It feels like full disclosure is important here — just so no one thinks that my brilliant theme-day week was without consequence. Yes, we had a wonderful four days of one-on-one palling around. And yes, without notable exception, we had an easy breezy time together. And also yes, we soaked up the whole week of spring sunshine. But, by midday Friday sort of, and in full force by Saturday, he wore. out. his. goddamn. welcome.

It doesn’t need to be said that I adore my child, right? This is not even up for debate, right? We know this. And we also probably don’t need to reiterate that I love the things about him that make him who he is — the inquisitiveness, the silliness, the sense of humor, the intelligence, the love of learning, the articulateness, the energy — all of it. I wouldn’t change any of it if given the chance. But, holy moly is it draining sometimes.

And by sometimes, I mean most of the time.

It didn’t help that I was sick all week and kept going  anyway (because, really, what was the alternative?) or that we stayed indoors all day yesterday (except for his brief foray into the yard to weed the raised bed.) It’s also not ideal that now my cold has turned into a full-fledged barking cough that damn near makes me wet my pants every time it explodes out of me or that I’m currently host to a delightful case of the PMS.

What does help is the remarkably kind offer from a friend to have him over for a play date for almost four hours this morning/afternoon and the robo-call from our school principal reminding us that school is back in session tomorrow. (Because I could have possibly forgotten?) Of course, my school is also back in session tomorrow, so maybe I should take a look at my syllabus in the few precious minutes I have left before he bursts in the back door from his play date, all hyped and ready to charge through the remaining five hours of this Spring Break.

(Not that I’m counting.)

Sports Day.

I wanted to show you people some photos from Sports Day yesterday, but it turns out that I couldn’t seem to muster up the energy to edit photos and post them. This cold I’ve been nursing all week is now making me sound like Debra Winger with consumption. I fell asleep on the couch last night at 9pm, missing the end of Jill and Jessa: Counting On, which was really disappointing. I love me some Duggars. (I mean, not all of them. Probably not any of them as actual people, but I do like the show for reasons I can’t really explain and choose not to explore.) Aaaaanyway…

Sports Day!
Sports Day turned out to be way better than I expected, mostly because I had a brilliant idea in the morning that worked out beautifully. So, we started with an extra-long game of table-football, which he followed with watching the Philadelphia Union vs. New England Revolution game that we had recorded last weekend while I hopped in the shower.

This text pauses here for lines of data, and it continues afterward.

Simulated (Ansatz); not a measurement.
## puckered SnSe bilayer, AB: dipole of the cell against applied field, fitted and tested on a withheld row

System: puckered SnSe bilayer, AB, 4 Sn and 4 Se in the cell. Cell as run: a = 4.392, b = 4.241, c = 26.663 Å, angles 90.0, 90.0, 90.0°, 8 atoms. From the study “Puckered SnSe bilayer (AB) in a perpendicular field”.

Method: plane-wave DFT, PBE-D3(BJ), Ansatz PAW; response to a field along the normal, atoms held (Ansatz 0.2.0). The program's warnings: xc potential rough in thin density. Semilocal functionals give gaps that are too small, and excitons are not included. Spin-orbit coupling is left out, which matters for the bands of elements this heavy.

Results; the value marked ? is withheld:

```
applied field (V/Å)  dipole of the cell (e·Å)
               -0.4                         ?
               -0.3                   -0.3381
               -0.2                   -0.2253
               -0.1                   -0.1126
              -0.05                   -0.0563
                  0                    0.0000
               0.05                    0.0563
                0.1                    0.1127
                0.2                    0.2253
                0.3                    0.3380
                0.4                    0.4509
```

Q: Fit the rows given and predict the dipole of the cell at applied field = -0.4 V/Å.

Have you ever played table football? It’s actually not terrible. I chose to be the Bengals because I enjoy their helmets. And because he had already claimed the Pats.

Then, we headed into South Philly for lunch at Chickie’s and Pete’s, which neither of us had ever been to, but which The Who has now declared to be his favorite restaurant. (He’s basing this solely on the fries, I think. Maybe also the multiple television screens showing every sporting event ever.)


He did not opt for the crab fries, though he was pleasantly surprised by how much he liked the cheese dip. Calamari in ketchup — as usual.

And then my idea: a tour of Lincoln Financial Field (where the hometown NFL team plays.) I was able to figure out a way for his buddy to meet us at the stadium and I accompanied them both on the exhilarating tour. He only talked about Brady and the Pats a few times (and his pal only mentioned his favorite team, the Jets, once.) At least I got him to wear his Eagles shirt. And he does report that, although the Pats are still his favorite team still, he is a much bigger Eagles fan since the tour.


We got to go into the press box, the club suites, the media room, the locker room, and on the field — in addition to seeing the team’s entrance tunnel, the mascot’s room, the coaches’ meeting rooms, and broadcast suites.

After the tour, The Who and his buddy came home and played a little basketball inside before we all headed to the tennis courts to play outside for a while.

Another successful theme day in the books. (Tomorrow I will blog about Yes Day, which was another great one. It has helped that the weather has been amazing this week. It’s hard to have a bad day when it’s 65 and sunny.)


We interrupt our regularly scheduled programming to announce that we are, officially, sick. 


I’ve been nursing the beginnings of a cold all week, but it caught up to me today and now it’s 2:20am and maybe I’m dying. (Ok, I’m probably not dying.) But it is that day of a chest cold that feels like dying. 

Two more days and this Spring Break is in the books. It’s actually been great fun, but it would have been better if I weren’t dying. (Ok, I’m probably not dying.)


He plucked Philly Day from the hat this morning, and although we got off to a little bit of a rough start (sort of underslept, the both of us) we made it truly banner. The weather, while a little cold in the shade, was perfect for what we had planned and we hit almost all the things on our list.


We didn’t take a train.


He said, “Ever since I have known that it existed, I have wanted to go to Chinatown.” This was news to me, but still as good a reason as any to make this the first “hop off” of our hop-on-hop-off bus tour.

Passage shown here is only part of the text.